5 Her herbage is pelted, stung by the rain;

Bruised all her petals, and moaning in cold
Mokihana's sun, his wat’ry beams.
I have acted in good faith and honor,
My complaint is only to you--
10 A matter that touches my life.

Best watch within and toward Ka-ula;
Question each breeze, note every rumor,
Even the whisper of Malua-kele.
Search high and search low, unobservant.

15 There is life in the breath from her body,
Fond caress by a hand not inconstant.
Like fissured groves of coral
Stand the ragged clumps of lehua.
Many the houses, easy the life.

20 You have your portion--of love;
Humanity smells at the door.
Aye, indeed.

The imagery of this poem is peculiarly obscure and the meaning difficult of translation. The allusions are so local and special that their meaning does not carry to a distance.

Wai-aleale is the central mountain mass of Kauai, about 6,000 feet high. Its summit, a cold, fog-swept wilderness of swamp and lake beset with dwarfish growths of lehua, is used as the symbol of a woman, impulsively kind, yet in turn passionate and disdainful. The physical attributes of the mountain are ascribed to her, its spells of frosty coldness, its gloom and distance, its fickleness of weather, the repellant hirsuteness of the stunted vegetation that fringes the central swamp--these things are described as symbols of her temper, character, and physical make-up. The bloom and herbage of the wilderness, much pelted by the storm, are figures to represent her physical charms. But spite of all these faults and imperfections, a perennial fragrance, as of mokihana, clings to her person, and she is the object of devoted love, capable of weaving the spell of fascination about her victims.

This poem furnishes a good example of a peculiarity that often is an obstacle to the understanding of Hawaiian poetry. It is the breaking up of the composition into a number of parts that have but a loose seeming connection the one with the other.


103:a Full form, pahu-hula.

105:a Lehua makanoe. The lehua trees that grow on the top of Wai-aleale, the mountain mass of Kauai, are of peculiar form, low, stunted, and so furzy as to be almost thorny, kuku, as mentioned in the next line.
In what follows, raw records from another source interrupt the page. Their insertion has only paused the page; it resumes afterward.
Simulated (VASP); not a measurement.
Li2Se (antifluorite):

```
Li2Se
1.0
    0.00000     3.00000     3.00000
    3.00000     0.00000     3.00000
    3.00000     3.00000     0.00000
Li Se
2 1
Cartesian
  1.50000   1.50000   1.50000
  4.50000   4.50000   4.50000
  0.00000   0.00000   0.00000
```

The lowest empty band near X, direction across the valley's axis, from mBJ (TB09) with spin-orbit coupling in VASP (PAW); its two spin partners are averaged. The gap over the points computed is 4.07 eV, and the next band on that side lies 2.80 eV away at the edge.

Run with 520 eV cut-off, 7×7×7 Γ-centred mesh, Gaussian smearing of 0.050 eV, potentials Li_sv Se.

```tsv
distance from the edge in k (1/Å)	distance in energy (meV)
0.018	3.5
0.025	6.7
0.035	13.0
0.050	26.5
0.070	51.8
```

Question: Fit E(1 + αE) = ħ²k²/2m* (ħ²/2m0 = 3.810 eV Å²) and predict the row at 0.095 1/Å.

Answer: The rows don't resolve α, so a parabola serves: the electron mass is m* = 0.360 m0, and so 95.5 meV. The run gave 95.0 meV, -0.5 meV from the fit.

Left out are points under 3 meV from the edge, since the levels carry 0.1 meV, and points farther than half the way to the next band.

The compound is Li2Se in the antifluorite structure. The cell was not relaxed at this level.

105:b Ai-po. A swamp that occupies the summit basin of the mountain, in and about which the thorny lehua trees above mentioned stand as a fringe.

105:c Hau-a-iliki. A word made up of hau, dew or frost, and iliki, to smite. The a is merely a connective.

105:d Mokihana. The name of a region on the flank of Wai-aleale, also a plant that grows there, whose berry is fragrant and is used in making wreaths.

105:e Ka-ula. A small rocky island visible from Kauai.

105:f Malua-kele. A wind.

105:g Halau. The shed or house which sheltered the canoe, wa’a, which latter, as we have seen, was often used figuratively to mean the human body, especially the body of a woman. Kamau ke ea i ka halau might be translated "persistent the breath from her body." "There's kames o’ hinny ’tween my luve's lips."

105:h Wawae-noho. Literally the foot that abides; it is the name of a place. Here it is to be understood as meaning constancy. It is an instance in which the concrete stands for the abstract.

105:i Hauna. An odor. In this connection it means the odor that hangs about a human habitation. The hidden allusion, it is needless to say, is to sexual attractiveness.